Identifying a defective RAM IC on laptops with soldered memory

Warning: some information in this article is uncertain and based onto third-party reverse engineering efforts. Official documentation from the memory controller manufacturer is required, however Intel does not make it public. This only shows the idea to narrow down the fault. Additionally, other factors such as a PCB or CPU fault could be the cause and not the RAM ICs themselves (e.g. common failure on MacBook Air 13" 2011 with board number 820-3023).

Introduction

We will take the MacBook Pro Late 2013 15" IG with board number 820-3662 as a case study, in its 16 GiB RAM configuration which means fully populated with the 32 RAM ICs. This specific logic board was not passing ASD EFI memory tests.

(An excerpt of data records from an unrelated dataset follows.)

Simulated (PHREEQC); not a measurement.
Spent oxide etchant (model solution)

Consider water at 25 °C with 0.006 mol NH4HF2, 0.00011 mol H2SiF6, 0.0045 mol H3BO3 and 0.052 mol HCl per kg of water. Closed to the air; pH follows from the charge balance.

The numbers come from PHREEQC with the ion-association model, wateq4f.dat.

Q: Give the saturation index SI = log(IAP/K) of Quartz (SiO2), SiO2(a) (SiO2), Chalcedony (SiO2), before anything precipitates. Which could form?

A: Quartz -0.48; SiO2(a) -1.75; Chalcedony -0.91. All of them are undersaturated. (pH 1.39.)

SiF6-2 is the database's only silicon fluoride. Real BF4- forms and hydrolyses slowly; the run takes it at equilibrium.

Each RAM IC has a data bus with of 8 bits, so 8 ICs are needed for the full 64-bit width data bus found in modern PCs. On top of that, there are two memory channels and 2 ranks per channel for a total of 4×8=32 ICs. This also means that 1 data bit on the memory data bus has 4 associated ICs.

The memory controller does the mapping from physical addresses as seen by the CPU to the actual channel, rank, bank, row and column.

Note that under an operating system, the software executing on the CPU will see virtual addresses and not physical addresses, the operating system manages the virtual address space and the MMU (Memory Management Unit), part of the CPU, does the translation between the two, but this not directly relevant here.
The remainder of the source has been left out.